Secretary of State Hillary Clinton is in Hawaii to meet Japanese Foreign Minister Katsuya Okada on Tuesday and deliver an address on U.S. policy in the Asia-Pacific region. Clinton is on the first leg of a Pacific tour that will take her to New Guinea, New Zealand and Australia.
The secretary's speech at the U.S.-sponsored East-West Center in Honolulu comes as the Obama administration nears the end of a first year in office that Clinton says gave substance to its pledges to re-engage with Asia-Pacific nations.
The Clinton trip is her fourth to a region she says felt neglected by the United States during the Bush administration, and is now breathing a collective "sigh of relief" at the resumption of active U.S. engagement.
In a talk with reporters en route to Hawaii, she said there is universal recognition that China is a "rising power of the 21st century" and that other Asian countries want to see the United States involved in the region as a force for peace and a guarantor of stability as that rise occurs.
Clinton said the Obama administration seeks a mature relationship with China, one that "doesn't go off the rails" despite differences with Beijing about American arms sales to Taiwan and an expected meeting next month between President Obama and Tibetan spiritual leader the Dalai Lama.
"It has been American policy and will remain American policy that we will provide defensive arms for Taiwan," she said. "We have a different perspective on the role and ambitions of the Dalai Lama, which we've been very public about, in expressing that we do not support any claims on the sovereignty or territorial integrity of China. You know we reject that but we support the legitimate desire for cultural and religious respect and autonomy. And, those are views that are consonant with our values."
Clinton called last year's United Nations sanctions resolution against North Korea for its missile and nuclear weapons tests a tangible result of U.S. Asian diplomacy and expressed hope it will be a milestone toward resumption of Chinese-sponsored six-party talks on Pyongyang's nuclear program.
She dismissed renewed North Korean calls for peace treaty talks with the United States as a prelude to Pyongyang's return to nuclear negotiations, saying the six-party framework provides for discussions on new security arrangements for the region.
"My hope is that the Chinese will call for a resumption of the six-party talks at some point in the future and that, as part of the agenda for the six-party talks, there will be opportunities for these bilateral discussions on the margins. And, we stand ready to have those discussions with North Korea. But we feel strongly that the six-party talks framework needs to be re-energized and we're hoping that will happen," she said.

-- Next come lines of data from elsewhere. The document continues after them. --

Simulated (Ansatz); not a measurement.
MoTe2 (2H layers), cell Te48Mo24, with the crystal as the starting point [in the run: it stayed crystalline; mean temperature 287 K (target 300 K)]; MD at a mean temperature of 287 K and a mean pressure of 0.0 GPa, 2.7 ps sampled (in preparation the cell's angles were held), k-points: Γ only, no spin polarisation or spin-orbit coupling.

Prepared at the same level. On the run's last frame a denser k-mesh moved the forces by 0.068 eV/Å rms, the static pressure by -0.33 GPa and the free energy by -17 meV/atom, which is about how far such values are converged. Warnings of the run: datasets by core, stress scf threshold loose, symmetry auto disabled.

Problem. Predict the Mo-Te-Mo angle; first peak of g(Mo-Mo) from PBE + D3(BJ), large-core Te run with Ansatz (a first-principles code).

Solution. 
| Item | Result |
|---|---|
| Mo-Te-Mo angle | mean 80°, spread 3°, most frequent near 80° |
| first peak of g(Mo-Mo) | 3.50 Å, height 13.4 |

Clinton's meeting with her Japanese counterpart is expected to focus on the Tokyo government's discontent with an agreement signed in 2006 under which the United States would move 8,000 American troops from Okinawa to Guam and relocate others in Okinawa to ease the burden for residents of the southern Japanese island.
The process would be largely financed by Japan.
Leaders of the left-leaning coalition which won Japanese elections last year campaigned for sharper reductions in the U.S. Okinawa presence, including the closure of the Futenma Marine base, a focus of Japanese criticism for its environmental impact and past criminal cases involving U.S. troops.
Since taking office last August, the government of Japanese Prime Minister Yukio Hatoyama has softened the rhetoric on Futenma but does want to revisit the agreement.
In her comments with reporters, Clinton avoided specifics on Okinawa but said the American-Japanese security alliance, nearing its 50th anniversary January 19, is "bigger than any one issue."
The Obama administration has said on a number of occasions that it does not want to alter the base accord, the product of years of delicate negotiations.